Always Learning

December 30, 2005
Rev. Darcey Laine

Sabbatical Episode 6: Gaia and Gratitude

My final class at University of Creation Spirituality was taught by Joanna Macy, renowned Buddhist teacher, Nuclear Activist and Deep Ecologist. She also taught at Starr King while I was in seminary, but her classes were so popular, I never got a chance to study with her.

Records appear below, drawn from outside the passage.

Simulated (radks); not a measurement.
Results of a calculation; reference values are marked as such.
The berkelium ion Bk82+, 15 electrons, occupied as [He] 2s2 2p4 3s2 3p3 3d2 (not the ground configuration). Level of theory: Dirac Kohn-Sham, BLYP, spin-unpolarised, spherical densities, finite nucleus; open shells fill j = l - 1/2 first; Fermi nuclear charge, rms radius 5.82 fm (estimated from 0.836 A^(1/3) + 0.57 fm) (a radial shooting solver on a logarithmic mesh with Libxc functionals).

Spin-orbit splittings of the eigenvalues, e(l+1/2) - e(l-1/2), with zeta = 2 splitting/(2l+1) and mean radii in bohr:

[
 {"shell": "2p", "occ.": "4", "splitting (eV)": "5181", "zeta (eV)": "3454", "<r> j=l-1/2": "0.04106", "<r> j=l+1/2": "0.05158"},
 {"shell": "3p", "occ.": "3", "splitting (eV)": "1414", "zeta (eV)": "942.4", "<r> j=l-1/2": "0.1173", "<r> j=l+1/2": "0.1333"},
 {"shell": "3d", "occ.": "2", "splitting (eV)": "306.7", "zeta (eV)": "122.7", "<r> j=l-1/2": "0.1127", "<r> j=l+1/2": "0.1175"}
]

This class, called “Our Life as Gaia” was another 4 day intensive. Unlike previous intensives, however, there was no “art as meditation” in the afternoons since Joanna’s teaching style intertwines seminar, storytelling, meditation and group work. To prepare we read Richard Heinberg’s Powerdown: Options and Actions for a Post-Carbon World and Joanna’s book Coming Back to Life: Practices to Reconnect Our Lives, Our World. The focus of the intensive was to provide information and experiences that would help us reconnect with one another, our selves and with the earth so that we could act from that place in the world.

Joanna started with the premise that our culture is having a crisis of meaning as the stories we told ourselves are unraveling. What is required is a re-awakening to our living body, the earth. One session was spent in seminar learning some of the basics of System’s Theory, the modern scientific paradigm which brings the relationship among particles or “things” to the foreground. We experienced the “Truth Mandala,” a form created to hold the strong emotions of a group she was working with as the wall fell in Berlin, but which is flexible enough to help other groups deal with the strong emotions of our disconnection from our world. Another day focused on expanding our sense of time. Joanna postulates that “the time medium in which we live is actually accelerating” and that our connection with the past and future is broken. We must remember to ask “what would future generations want us to do?” in answering questions like “what will we do with the poisons we have created?” which Joanna suggests is the most important choice of our generation.

This intensive was not only my final class at UCS, but was to be the last class taught at this incarnation of the school. The master’s program had been offered in connection with Naropa Univeristy, but Naropa and UCS (now Wisdom University) had decided to go their separate ways. Throughout the weekend staff and faculty were packing boxes, and everyone was saying their goodbyes. At the end of the last class Joanna led a ritual that held, not only the end of the class, but the end of the school as well. It was sad, and it was hard, but I learned again how healing it can be to take the time to say good bye, and how comforting to hold such an experience with others in community.

As I prepared to transition back into my post-sabbatical life at UUCPA, I was often overwhelmed with a sense of gratitude. I know well how lucky I am to have a semester to study just for the sake of study; to learn those things I needed to answer the questions of my own soul, to answer the questions my work with you has raised. So many of you took up extra pieces of the work I usually do so that I could have the space and time to think deeply and gain some perspective. And so in gratitude I offer those precious gifts I gathered on my journeys, my sense of reconnection to the earth, my expanded sense of time, a more cohesive cosmology, and a sense of the value of aesthetics in creating sacred space. I offer a stronger sense of what I believe is important for myself, for our community, for humanity and for our biosphere at this time. I hope I will be able to inspire and challenge you as I have been inspired and challenged. I offer this with a deep sense of gratitude.